I have no idea the exact structure of the QIB-UK product (but if anyone has a better idea, please email me), but I ran across an analogous product (I think) from the conventional space that turned out poorly for investors. The product, originally issued by Wachovia in 2005 before it was bought by Wells Fargo, (described in a NY Times article) had the mouthful of a name Floating Rate Structured Repackaged Asset-Backed Trust Securities Certificates, Series 2005-2 (called STRATS) provided an investment opportunity for retail investors in a trust preferred security issued by JP Morgan that could not be redeemed unless there was a change in tax laws or bank capital levels.

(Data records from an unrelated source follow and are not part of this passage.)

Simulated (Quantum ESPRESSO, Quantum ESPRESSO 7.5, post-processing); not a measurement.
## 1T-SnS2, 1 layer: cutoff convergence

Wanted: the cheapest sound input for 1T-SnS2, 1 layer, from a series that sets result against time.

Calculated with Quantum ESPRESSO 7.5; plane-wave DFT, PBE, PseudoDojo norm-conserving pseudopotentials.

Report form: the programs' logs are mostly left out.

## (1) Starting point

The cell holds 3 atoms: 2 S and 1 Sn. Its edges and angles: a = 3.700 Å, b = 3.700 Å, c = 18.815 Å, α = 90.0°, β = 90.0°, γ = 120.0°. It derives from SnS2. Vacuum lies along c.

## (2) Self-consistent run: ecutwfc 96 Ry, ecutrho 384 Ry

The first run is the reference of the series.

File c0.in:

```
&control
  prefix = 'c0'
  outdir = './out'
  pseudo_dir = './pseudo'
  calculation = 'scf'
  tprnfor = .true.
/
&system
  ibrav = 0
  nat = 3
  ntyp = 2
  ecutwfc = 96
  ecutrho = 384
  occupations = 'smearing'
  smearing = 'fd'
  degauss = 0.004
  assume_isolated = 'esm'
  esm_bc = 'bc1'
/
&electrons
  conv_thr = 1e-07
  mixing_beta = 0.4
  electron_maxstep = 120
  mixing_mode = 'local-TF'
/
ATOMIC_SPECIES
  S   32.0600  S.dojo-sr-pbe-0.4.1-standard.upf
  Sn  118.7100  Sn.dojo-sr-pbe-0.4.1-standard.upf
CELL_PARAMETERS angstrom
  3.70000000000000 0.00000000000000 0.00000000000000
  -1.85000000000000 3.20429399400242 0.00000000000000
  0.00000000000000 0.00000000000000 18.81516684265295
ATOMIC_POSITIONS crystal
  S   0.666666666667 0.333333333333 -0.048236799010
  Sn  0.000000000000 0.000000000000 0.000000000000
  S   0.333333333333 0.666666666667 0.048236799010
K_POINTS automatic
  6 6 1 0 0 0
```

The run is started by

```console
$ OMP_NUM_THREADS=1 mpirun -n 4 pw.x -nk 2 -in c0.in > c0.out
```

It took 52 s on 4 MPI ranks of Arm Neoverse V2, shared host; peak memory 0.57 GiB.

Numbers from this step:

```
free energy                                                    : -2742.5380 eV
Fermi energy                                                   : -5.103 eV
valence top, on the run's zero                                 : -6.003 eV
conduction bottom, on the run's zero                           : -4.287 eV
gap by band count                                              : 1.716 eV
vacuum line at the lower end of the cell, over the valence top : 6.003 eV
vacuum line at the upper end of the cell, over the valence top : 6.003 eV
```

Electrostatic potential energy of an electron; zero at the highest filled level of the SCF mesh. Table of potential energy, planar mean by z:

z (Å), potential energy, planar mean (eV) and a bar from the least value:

With the financial crisis occurring after issuance and before redemption, the regulatory termination clause was triggered and investors ended up taking quite a haircut: nearly $11 on a $25 par value security went to terminating the swap agreement, which was in place to provide variable returns between 3% and 8%. The NY Times describes the effect:
An investor who owned this security since it was created in 2005 collected about $6.70 in interest per share, and had a capital loss of $10.31 from an investment that was pitched as offering a modest but safe yield.This STRATS security is far different from whatever structure will be used by QIB-UK, but the similarities are that 1) the return is based on an underlying quasi-bond investment; 2) the returns to investors will be generated through a swap agreement (in the case of the QIB-UK product, it will most likely be a swap of returns based on a yet-to-be-issued sukuk); and 3) the complex structure required will almost certainly necessitate high fees for the originator.
It might not end up in a loss for investors; it will be a whole different investment, and details are so far sketchy. However, the question remains: why is it necessary to produce extraordinarily complex structured notes to give investors exposure to a sukuk? In part, it is because there are too few sukuk being issued to meet demand, but that can't be the only explanation because there are many other structured notes out there offering capital protection with no reference to sukuk.
More likely, the continued push within Islamic finance to sell structured notes (including capital-protected notes) is based on the incentive structure for Islamic financial institutions that want to offer fixed-income-like instruments that generate high fees when they are sold. That is not something unique to Islamic finance, by the way, but a transfer of the rules of conventional finance into Islamic finance. It is another reminder that Islamic finance largely plays within the rules set by conventional finance that puts profit against the best interest of investors.
UPDATE (9/25/12): Source of the news regarding the capital-protected note updated to Reuters.